The ground is never too steady under your feet. Away back in July when barely anyone was taking notice, Dundalk’s odyssey looked about as epic as a trip to the shop to buy fags. They had drawn at home with FC Hafnarfjördur, given up an away goal into the bargain and now, in the return leg in Iceland, had gone 1-0 down after six minutes.

Sitting in the dressing room at half-time that night, all of their plans, all of their big intentions for the year were looking worthless. They had been talking amongst themselves about having the season of all seasons, about winning the league for a third year on the bounce, about doing the double, about making an impact in Europe. And here they were, needing to score two goals in the second half away from home.

“And then we went out and missed a penalty!” Kenny laughs now. “We missed a penalty before we scored even one goal. But we got our two goals and even though we were hanging on a bit at the end, we came through. It just goes to show what the margins are.

The logistics

“We say it all the time. We don’t take it for granted. There is a fair degree of humility in the group. We reference it all the time, the fact that this is an opportunity to be grasped. I think the players get it, absolutely. I have no doubt that they do.”

It’s early on Thursday morning and already his head is crackling with the logistics of next week’s trip to St Petersburg.
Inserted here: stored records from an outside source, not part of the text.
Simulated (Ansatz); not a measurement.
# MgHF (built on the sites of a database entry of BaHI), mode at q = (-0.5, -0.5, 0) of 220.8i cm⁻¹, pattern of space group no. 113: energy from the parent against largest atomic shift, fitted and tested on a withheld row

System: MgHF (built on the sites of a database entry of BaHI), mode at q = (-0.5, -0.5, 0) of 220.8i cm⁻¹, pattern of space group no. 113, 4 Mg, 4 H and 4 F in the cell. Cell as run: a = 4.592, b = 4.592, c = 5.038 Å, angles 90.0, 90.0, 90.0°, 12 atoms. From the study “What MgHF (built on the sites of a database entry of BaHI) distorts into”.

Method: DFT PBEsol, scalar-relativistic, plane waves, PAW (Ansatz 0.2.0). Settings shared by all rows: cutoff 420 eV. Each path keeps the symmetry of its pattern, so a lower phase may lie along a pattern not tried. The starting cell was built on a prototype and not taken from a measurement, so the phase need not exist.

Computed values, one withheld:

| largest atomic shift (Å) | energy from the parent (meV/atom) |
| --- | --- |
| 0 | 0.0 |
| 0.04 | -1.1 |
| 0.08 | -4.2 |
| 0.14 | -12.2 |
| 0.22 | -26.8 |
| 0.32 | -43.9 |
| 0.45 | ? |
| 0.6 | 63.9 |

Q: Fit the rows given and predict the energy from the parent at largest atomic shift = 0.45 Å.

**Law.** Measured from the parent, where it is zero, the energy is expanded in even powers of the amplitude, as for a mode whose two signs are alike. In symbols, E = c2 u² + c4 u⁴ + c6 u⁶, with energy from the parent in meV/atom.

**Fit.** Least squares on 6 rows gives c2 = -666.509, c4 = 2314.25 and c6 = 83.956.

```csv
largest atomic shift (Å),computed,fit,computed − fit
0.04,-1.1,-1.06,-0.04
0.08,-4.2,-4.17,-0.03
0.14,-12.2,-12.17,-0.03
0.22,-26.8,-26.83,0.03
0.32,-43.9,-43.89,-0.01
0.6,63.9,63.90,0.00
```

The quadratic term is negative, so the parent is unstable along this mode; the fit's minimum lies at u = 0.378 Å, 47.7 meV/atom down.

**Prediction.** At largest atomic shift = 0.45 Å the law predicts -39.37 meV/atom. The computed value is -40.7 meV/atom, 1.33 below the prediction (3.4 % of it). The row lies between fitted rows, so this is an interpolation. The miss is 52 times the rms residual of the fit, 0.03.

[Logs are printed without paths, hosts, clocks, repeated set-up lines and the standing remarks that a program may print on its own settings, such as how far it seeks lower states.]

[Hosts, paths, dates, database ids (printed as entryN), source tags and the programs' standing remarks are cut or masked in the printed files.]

They fly to Russia on Tuesday, play Zenit on Thursday, stay and recover before coming back for the FAI Cup final against Cork City in the Aviva next Sunday. The flight is a charter and the slots have been moved around a bit, potentially messing up sleep schedules. Nice problems to have are still problems.

"As soon as we saw the Europe League fixtures, we said we want to fly in from Russia, land in Ballsbridge and go and play the cup final. We were saying that nearly before even our second game in the cup.

“We wanted to give the players a concept to buy into and this idea of flying in from Russia for the cup final is something we’ve been banging the drum on for a couple of months. We’ve been talking about having a season of all seasons.”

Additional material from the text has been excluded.